Day 50. Shoshoi WY. | End: Crowheart WY. | Mileage 2849.7
Distances so long, the occasional billboard advertises are in increments of hours rather than miles. A psychological blow for those who cannot travel at the posted speed limit signs.
Today is day 50 of a life on the move, on the road, trying to find an interesting finish.
I woke up to the news that Dirk’s knee is starting to hurt as well; this makes one of his and both mine. Not good, for we were pushing for another century. As I open the door I find the wind to be throwing another fit. Like a giant bully with his hand on the small kid’s head, no matter how much the little kid swung, he could never make contact. I am the small kid in this story, and the bully was the wind. With its hand on our heads, we just fought all day, relentlessly. The foothills of the mountains didn’t help the situation either. We agreed that we should take the longer route to stock up on food before heading out. Trying to ignore the fact that we were heading southwest, I knew my gut instinct was right and nothing was open or existed along the way. Yesterday as we were following highway 26, I learned not to rely on these small towns for food. Hell, one town named Hiland only had a whooping population of 10. You could blink and miss this town as you passed.
Making it to Riverton, we nearly got clipped by a number of vehicles. Two lanes to work with, 45mph speed limit and no traffic in sight, yet these trucks want to pass us with only inches. Truckers are the worst, then comes the want to be nascar drivers in their steal coffins they call a car. The typical young woman on the cell phone chatting away or putting on her make-up is the third danger we encounter. The decisions these kind of drivers make are both entertaining and crazy. The number one thing I love to watch is the petroleum tanker trucks pass us on top of a steep hill, blind to oncoming traffic. As this happens, I wait for the Hollywood explosion to happen so I can take a picture with huge flames behind me.
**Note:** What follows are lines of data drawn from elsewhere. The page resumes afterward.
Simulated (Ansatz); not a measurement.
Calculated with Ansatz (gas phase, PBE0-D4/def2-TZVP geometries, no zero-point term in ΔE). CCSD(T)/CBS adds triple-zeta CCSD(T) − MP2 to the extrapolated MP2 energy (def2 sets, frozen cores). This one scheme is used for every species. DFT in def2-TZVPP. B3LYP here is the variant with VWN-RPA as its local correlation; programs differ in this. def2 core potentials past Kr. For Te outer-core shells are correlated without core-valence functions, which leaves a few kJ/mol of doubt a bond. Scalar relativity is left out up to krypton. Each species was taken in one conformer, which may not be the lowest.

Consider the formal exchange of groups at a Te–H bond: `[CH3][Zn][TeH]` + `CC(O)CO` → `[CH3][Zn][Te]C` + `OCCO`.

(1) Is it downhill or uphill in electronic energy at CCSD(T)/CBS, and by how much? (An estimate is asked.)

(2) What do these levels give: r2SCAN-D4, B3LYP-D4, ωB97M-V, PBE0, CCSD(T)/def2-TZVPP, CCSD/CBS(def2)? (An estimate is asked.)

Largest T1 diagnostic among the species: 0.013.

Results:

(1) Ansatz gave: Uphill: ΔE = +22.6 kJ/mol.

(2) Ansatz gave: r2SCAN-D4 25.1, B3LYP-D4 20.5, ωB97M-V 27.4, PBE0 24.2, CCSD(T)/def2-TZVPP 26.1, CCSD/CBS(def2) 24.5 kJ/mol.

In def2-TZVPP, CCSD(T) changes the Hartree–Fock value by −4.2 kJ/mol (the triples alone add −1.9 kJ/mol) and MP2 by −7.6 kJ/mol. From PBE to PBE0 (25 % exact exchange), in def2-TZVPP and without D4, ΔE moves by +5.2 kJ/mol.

The ride was physically draining, wind at a consistent 20+ mph with gusts that I had to lean into in order to stay upright. As I live in Florida, I am used to the winds during a hurricane. I can contest these winds remind me of those days I would venture out during a storm to catch the wind with a bed sheet, cruising down the street at Mach III on my skateboard. If only we could figure out a way to mount a sail to the bikes, we would be set.
I loved the change of scenery. Moving from the desert-like rolling hills to the valleys and meadows, I was snapping shots everywhere. We pushed on, trying to beat the sun and make it to Dubois. The wind took too much off our speed that we only managed to make it to Crowheart, 30 miles short of the century. Understanding the wind was the factor, all we could do was find shelter and not get pissed off. The cold moved in within minutes of stopping at the only store in town. We hurried to put on the only warm clothes we had, totally unprepared for this sudden change in mountain weather. As we sat on the benches out front of the watering hole, we had a good conversation with two guys pushing west in their U-Haul. Funny as hell and really enthusiastic, they helped us forget the problems we faced. As soon as they took off we ate our subway sandwiches, ones we stashed for dinner from the Riverton store and tried to find a place to sleep. Being the only other building in sight, I checked out the VFD station across the street. Looked clear, safe and away from any traffic or onlookers.
We rolled out the sleeping mats and bags under the porch, deciding no tent tonight. As the last of the light faded, I was well on my way to sleep. It was a cold, dark and quiet night, with nothing but the howling of the wind. Waking up a few times, all I can remember is squinting my eyes as the moon was so bright.